I hit you with baroque. It is intended to thrill. It belongs to a specific period. It refers to the ornate and heavily ornamented music of the said period ( from approximately 1600 to 1750). Perhaps the most easily identified is the compositions of Pachelbel, Handel, Vivaldi and Henry Purcell.
Abstracted Context: It's like you watch Madonna on stage and then have to listen to her recorded audio without the drama on stage.
Your criticism is not new. In fact that is what dogged the composers of baroque for a long time. The term itself was negative for some time.
Ravel and Debussy were masters of Impressionist music. Let me give you one of the best known compositions of Maurice Ravel:
Bolero. As you can notice, there are few if any sound aids. There is therefore need to multiply the instruments so the person sitting at the very end on the cheaper tickets can hear it. The idea of the composer is to to fill up the chamber with music - even at crescendo. Ravel, like Wagner believed in multiple instruments and truly delivered a concert with all those instruments playing in turns and ending together in one big effort!
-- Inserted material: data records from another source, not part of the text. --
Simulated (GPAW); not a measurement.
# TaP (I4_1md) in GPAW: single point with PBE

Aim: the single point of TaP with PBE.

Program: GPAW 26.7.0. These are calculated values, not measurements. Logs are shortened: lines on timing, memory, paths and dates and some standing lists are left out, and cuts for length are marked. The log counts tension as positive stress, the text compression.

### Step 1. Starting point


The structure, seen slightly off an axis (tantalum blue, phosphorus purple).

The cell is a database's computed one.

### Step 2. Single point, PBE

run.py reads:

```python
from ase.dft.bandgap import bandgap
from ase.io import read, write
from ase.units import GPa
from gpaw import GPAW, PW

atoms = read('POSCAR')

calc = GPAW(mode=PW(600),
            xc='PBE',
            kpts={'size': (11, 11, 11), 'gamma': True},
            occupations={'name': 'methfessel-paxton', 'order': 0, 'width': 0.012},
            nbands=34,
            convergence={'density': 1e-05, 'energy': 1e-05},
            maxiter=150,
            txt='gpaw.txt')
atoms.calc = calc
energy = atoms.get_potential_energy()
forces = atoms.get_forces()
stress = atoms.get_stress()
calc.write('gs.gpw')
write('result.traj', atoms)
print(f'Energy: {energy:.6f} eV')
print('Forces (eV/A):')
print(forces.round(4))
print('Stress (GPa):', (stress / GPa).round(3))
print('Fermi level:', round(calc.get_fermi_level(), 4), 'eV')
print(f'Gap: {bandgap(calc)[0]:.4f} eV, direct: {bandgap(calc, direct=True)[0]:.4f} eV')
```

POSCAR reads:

First, let me say that I do not have problems with "classical music" in general---just with that type of noisy big-band racket. If, for some strange reason, I were minded to listen to "classical music", I'd probably consider musical things---on solo piano, piano+violin, piano+violin+cello, or at worst, one of those four-fiddler things---by the likes of Ravel, Satie, Debussy, etc.
I don't know what you mean by "abstracted from its context"; so that doesn't help me at all in understanding that mish-mash you hit us with. I can also think of numerous horrible pieces that are not meant to be "part" of anything (visual or otherwise); so that argument too doesn't help me.